Counterexample to Jensen's Inequality when the convex function admits values in the extended real set

Question

Let $(X,A,\mu)$ be a set, a $\sigma$-algebra and a measure. Suppose that $\mu(X) = 1$. Let $u : X \rightarrow {\mathbb{R}}$ and $f : \mathbb{R} \rightarrow \mathbb{R} \, \cup \, \{+\infty \} $ be an integrable function and a convex, lower semi-continous function respectively. Then $$\int_{X} f \circ u \, d\mu \geq f \left( \int_{X} u \, d\mu \right)$$ This is the version of Jensen's Inequality I'm working with (note that convex functions with values in $\mathbb{R} \cup {+\infty}$ are not automatically continous and that LSC is required in order to have the lower affine approximants required to prove the theorem). I'd like to find a counterexample to this inequality when $f$ is convex but not necessarily lower semi-continous. I expected it to be quite easy to find, but the fact that $E = \{ x \in \mathbb{R} | f(x) < +\infty \}$ has to be an interval and that $u(x)$ has to be in $E$ for almost every $x \in X$ for the left-hand side of the equation not to be $+\infty$ is kinda annoying!

Answer 1

It seems to me the hypothesis of lower semi-continuity is not needed.

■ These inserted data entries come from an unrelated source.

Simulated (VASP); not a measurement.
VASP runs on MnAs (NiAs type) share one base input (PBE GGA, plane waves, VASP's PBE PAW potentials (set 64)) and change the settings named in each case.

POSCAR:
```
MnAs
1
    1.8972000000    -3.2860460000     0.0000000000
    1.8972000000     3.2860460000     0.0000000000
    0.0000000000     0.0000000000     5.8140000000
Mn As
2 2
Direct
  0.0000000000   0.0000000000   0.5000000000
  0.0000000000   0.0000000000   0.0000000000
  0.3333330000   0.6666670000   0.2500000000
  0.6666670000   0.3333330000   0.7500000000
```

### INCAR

The left side of your inequality is well defined, though perhaps equal to $+\infty$. In this case the inequality holds trivially. If $\int_X f\circ u \,d\mu<\infty$, then $\mu(\{x\in X: u(x)\in\{f=+\infty\}\})=0$. Let $G$ denote $\{x\in X: u(x)\in\{f<+\infty\}\}$. Let $g$ be $f$ redefined (if necessary) at the finite endpoints of $\{f<+\infty\}$ so as to be lsc; that is, if $b$ is such an endpoint then $g(b):=\liminf_{t\to b} f(t)$. Then $$ \int_X f\circ u \, d\mu=\int_G f\circ u \, d\mu=\int_G g\circ u \, d\mu\ge g\left(\int_G u \, d\mu\right)=g\left(\int_X u \, d\mu\right)=f\left(\int_X u \, d\mu\right). $$ Here the inequality follows from the lsc form of Jensen that you noted, and the final equality is true because $\int_X u \, d\mu\in \{f<+\infty\}$.